College CostsWASHINGTON — In order to reverse the trend of students and families being forced to shoulder an increasing share of the cost of college, the federal government should develop a “new formula” that will incentivize states to invest more in higher education.

That’s the crux of a new report titled “A Great Recession, a Great Retreat: A Call for a Public College Quality Compact,” released Monday by the Center for American Progress.

The report shows that between fiscal year 2003 and fiscal year 2010, state funding declined from 30.9 percent of total revenue for public colleges to 22.3 percent. Meanwhile, as college costs rose, more students began to borrow more money. Specifically, the share of students borrowing to pay for college grew from 35 percent to 40 percent between 2008 and 2012, and the average amount borrowed annually rose from $6,200 to $7,800, the report states.

U.S. Under Secretary of Education Ted Mitchell said the report speaks to the need to tackle what he characterized as “systematic disinvestment by states throughout the Great Recession in higher education.”

“I think it’s critically important as states’ economies improve and the nation’s economy improves for us to remind our partners at the state level that where they are is not OK,” Mitchell said. “The taking of what was a fairly balanced three-party compact between states and families and the federal government and unbalancing that in a way that really does damage to the students that we’re most concerned have access to and through college needs to change dramatically.”
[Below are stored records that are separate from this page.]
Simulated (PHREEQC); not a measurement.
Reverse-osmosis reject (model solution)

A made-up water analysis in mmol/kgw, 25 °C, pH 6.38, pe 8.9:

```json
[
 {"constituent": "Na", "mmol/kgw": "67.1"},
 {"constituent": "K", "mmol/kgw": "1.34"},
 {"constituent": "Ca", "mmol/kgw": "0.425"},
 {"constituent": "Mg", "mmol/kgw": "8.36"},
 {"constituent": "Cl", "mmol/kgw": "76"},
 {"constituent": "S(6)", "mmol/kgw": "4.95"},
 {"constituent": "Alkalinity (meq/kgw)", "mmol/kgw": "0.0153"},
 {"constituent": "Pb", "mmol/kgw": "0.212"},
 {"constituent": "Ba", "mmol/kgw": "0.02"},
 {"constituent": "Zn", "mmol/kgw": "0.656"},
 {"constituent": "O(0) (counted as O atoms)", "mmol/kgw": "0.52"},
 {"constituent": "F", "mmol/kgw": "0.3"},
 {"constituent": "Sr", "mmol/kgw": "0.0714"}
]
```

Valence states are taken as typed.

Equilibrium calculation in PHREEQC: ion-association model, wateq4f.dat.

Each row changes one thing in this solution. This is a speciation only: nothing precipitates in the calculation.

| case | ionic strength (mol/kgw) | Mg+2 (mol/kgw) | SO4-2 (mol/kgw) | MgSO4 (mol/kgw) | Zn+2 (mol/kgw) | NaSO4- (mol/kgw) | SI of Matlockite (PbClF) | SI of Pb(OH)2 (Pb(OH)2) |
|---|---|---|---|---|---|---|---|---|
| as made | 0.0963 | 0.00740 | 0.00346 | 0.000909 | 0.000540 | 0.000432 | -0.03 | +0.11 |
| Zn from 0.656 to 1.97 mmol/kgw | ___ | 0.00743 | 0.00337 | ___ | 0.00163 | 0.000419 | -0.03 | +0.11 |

He said the U.S. Department of Education has sought for the past several years to make college more affordable through its proposed State Higher Education Performance Fund of $4 billion. The proposed fund would use competitive state grants to encourage “systemic efforts to make higher education more affordable and increase college access and success, particularly for low-income students,” according to the department.

The compact called for by the Center for American Progress is far more ambitious in that it envisages using some $1.4 trillion in revenue over a span of 10 years that the center believes can be raised through bipartisan tax reform that would — among other things — scrap various tax breaks for business that the center believes are being exploited.